Content-focused answers describe what the passage says rather than why it says it. If a passage mentions a 1995 study showing increased efficiency, a content-focused wrong answer might say "to indicate that efficiency increased in 1995" rather than the correct function-focused answer "to provide evidence supporting the author's claim about technological improvements."

Scope errors mischaracterize the breadth of the function. An answer might claim a sentence "proves" something when it merely "suggests" it, or state that a paragraph "introduces the passage's main argument" when it only introduces one component of that argument.

Reversal errors flip the actual function, perhaps claiming the author mentions something to support a view when the author actually mentions it to criticize that view.

Misplaced function answers describe a function that appears elsewhere in the passage but not in the referenced location.

Too-specific or too-general answers operate at the wrong level of abstraction, either focusing on minor details of the function or describing it so broadly that the answer becomes vague and unhelpful.

Concept Relationships

Function questions exist within an interconnected web of reading comprehension skills. At the foundation lies basic passage comprehension—students must understand what the passage says before analyzing why it says it. This literal understanding enables structural analysis, the recognition of how passage components relate to each other. Structural analysis, in turn, supports function identification, the ability to articulate the purpose of specific elements.

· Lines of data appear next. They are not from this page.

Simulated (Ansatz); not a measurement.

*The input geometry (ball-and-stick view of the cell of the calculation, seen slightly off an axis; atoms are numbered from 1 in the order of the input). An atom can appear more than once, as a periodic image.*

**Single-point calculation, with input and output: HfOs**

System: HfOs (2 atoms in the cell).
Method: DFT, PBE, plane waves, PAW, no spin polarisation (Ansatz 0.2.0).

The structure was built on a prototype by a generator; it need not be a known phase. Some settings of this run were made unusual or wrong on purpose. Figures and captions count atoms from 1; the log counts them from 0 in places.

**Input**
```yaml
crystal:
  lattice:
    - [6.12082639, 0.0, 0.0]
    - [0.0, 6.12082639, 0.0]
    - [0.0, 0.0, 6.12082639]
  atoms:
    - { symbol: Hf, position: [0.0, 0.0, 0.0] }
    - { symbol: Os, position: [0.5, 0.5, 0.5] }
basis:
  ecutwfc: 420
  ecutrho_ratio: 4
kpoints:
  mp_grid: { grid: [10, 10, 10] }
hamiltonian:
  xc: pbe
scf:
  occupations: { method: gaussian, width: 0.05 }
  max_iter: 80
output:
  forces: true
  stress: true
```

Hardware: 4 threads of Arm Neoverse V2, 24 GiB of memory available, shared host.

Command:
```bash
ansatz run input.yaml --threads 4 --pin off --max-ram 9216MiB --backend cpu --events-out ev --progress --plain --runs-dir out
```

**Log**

Function questions connect intimately to structure questions, which ask about overall passage organization. Both question types require passage mapping and architectural thinking. The difference is scope: structure questions address the entire passage's organization, while function questions zoom in on specific components. Mastering function questions thus builds skills directly transferable to structure questions.

Function questions also relate to main point questions and primary purpose questions. Understanding global function—how a passage element contributes to the author's overall purpose—requires knowing what that overall purpose is. Conversely, recognizing how individual parts function helps synthesize understanding of the whole.

The relationship flows as follows:

Literal Comprehension → enables → Structural Analysis → enables → Function Identification → contributes to → Global Understanding → improves performance on → Main Point, Primary Purpose, and Structure Questions

Additionally, function questions connect to inference questions because both require reading between the lines. While inference questions ask what follows logically from the passage, function questions ask what role passage elements play—both require moving beyond surface-level reading.

High-Yield Facts

Function questions ask WHY the author included something, not WHAT the author said—this distinction is the fundamental key to identifying and answering these questions correctly.

The word "primarily" in function question stems signals that passage elements may serve multiple purposes, but only one is most important—eliminate answers that describe secondary or minor functions.

Examples and illustrations are the most frequently tested passage elements in function questions—they typically function to demonstrate, clarify, or support an abstract principle or claim.

Correct answers to function questions must be supported by both local context (surrounding sentences) and global context (overall passage purpose)—answers that ignore either level are wrong.

Contrast indicators ("however," "but," "unlike") signal that the following content functions to distinguish, differentiate, or present an alternative—these are high-probability function question targets.

  • Function questions typically comprise 15-25% of Reading Comprehension questions on any given LSAT, making them one of the most common question types.
  • Opening paragraphs frequently function to provide context, introduce a problem, or present a theory that the rest of the passage will examine.
  • Closing paragraphs often function to synthesize information, present implications, or qualify earlier claims.
  • When an author mentions a competing theory or alternative view, it typically functions either to contrast with the author's preferred view or to present an objection that will be addressed.
  • Statistical data and research studies mentioned in passages almost always function as evidence supporting a claim rather than as the main point themselves.
  • Rhetorical questions in passages typically function to introduce a problem, highlight a puzzle, or transition to a new topic.
  • Historical background information usually functions to provide context necessary for understanding current debates or developments.
  • Technical definitions early in passages function to establish terminology that will be used throughout the passage.
  • Qualifications and limitations ("to some extent," "in most cases") function to add nuance and prevent overgeneralization of claims.
  • Analogies and comparisons function to clarify unfamiliar concepts by relating them to more familiar ones.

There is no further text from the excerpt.